Housing Affordability Rises in First Quarter

May 3, 2004

WASHINGTON – A drop in mortgage interest rates, rising family income and a dip in home prices boosted housing affordability conditions in the first quarter, according to the National Association of Realtors®.

NAR's composite Housing Affordability Index was 144.1 during the first quarter of 2004, up 5.4 percentage points from 138.7 reported in the fourth quarter; it was 0.8 point below the same period a year earlier when it stood at 144.9.

NAR President Walt McDonald, broker-owner of Walt McDonald Real Estate in Riverside, Calif., said any index above the 100 mark means generally favorable conditions exist. "As a broad national gauge, the housing affordability index is expected to stay above 130 for the rest of the year – meaning there's a lot of headroom in the market," he said.

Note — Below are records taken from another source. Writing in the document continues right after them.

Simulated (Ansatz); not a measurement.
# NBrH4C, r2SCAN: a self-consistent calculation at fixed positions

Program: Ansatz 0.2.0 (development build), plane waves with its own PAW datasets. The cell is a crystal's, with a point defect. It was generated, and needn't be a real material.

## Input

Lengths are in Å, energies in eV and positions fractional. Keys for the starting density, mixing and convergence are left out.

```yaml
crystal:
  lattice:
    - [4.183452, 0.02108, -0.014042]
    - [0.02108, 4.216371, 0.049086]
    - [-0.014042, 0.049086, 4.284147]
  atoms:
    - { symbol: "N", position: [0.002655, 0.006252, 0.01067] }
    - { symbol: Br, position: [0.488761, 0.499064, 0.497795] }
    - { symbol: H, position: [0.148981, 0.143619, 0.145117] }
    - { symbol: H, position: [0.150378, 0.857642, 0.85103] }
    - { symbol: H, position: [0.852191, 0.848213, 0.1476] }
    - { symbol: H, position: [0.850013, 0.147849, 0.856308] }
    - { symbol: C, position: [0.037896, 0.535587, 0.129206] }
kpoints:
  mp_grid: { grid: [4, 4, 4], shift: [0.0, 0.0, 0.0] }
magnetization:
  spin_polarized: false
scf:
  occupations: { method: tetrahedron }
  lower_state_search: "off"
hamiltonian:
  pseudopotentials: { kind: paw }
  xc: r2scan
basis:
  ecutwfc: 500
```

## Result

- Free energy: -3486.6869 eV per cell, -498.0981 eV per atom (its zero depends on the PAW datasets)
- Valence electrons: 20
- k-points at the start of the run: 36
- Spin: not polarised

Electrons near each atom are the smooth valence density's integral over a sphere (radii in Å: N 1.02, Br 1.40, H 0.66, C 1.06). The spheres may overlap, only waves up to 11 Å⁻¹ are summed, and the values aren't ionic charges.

The index shows the nation's typical household had 144.1 percent of the income needed to purchase a home at the first quarter median existing-home price, which was $170,800. This index measures affordability factors for all homebuyers making a 20 percent downpayment, with an index of 100 defined as the point where a median-income family has the exact amount of income needed to purchase a median-priced existing home. The first-quarter median family income was projected to be $54,517.

David Lereah, NAR's chief economist, noted interest rates have spurted in recent weeks. "Although mortgage interest rates have risen in the last month, housing affordability conditions remain favorable," he said. "There are some challenges in the more expensive markets, but on balance, most of households in the United States can readily afford a typical home."

According to the Federal Housing Finance Board, the average effective mortgage interest rate for existing homes was 5.64 percent during the first quarter, down from 5.83 percent in the fourth quarter; it was 5.90 percent in the first quarter of 2003. This is a weighted average interest rate between fixed and adjustable loans, including the cost of points, and represents a true bottom-line mortgage cost.

In the first quarter, a median-income household could afford a home costing $246,100, which is well above the national median price of $170,800. "The typical family could afford to buy a home costing more than 4.5 times their annual income. Even so, the typical buyer paid just over 3.1 times their income for a home, so on a national basis home buyers are a far cry from overextending themselves," Lereah said.

Affordability for first-time homebuyers also improved, rising 3.8 percentage points in the first quarter to 83.4 from a reading of 79.6 in the fourth quarter; it was 0.5 point below the first quarter 2003 index.

The association's First-Time Homebuyer Affordability Index shows a typical first-time buyer household, aged 25 to 44, with an income of $30,980, had 83.4 percent of the income needed to purchase a typical starter home with a 10 percent downpayment. The median starter home price was $145,200, during the first quarter.

The index shows the typical first-time buyer could afford a home costing $121,100. "Although it's usually a challenge to buy your first home, there are more state and local programs today that are targeted to help entry level buyers," McDonald said. "Realtors® are a great source for information about first-time buyer programs that are available in their area.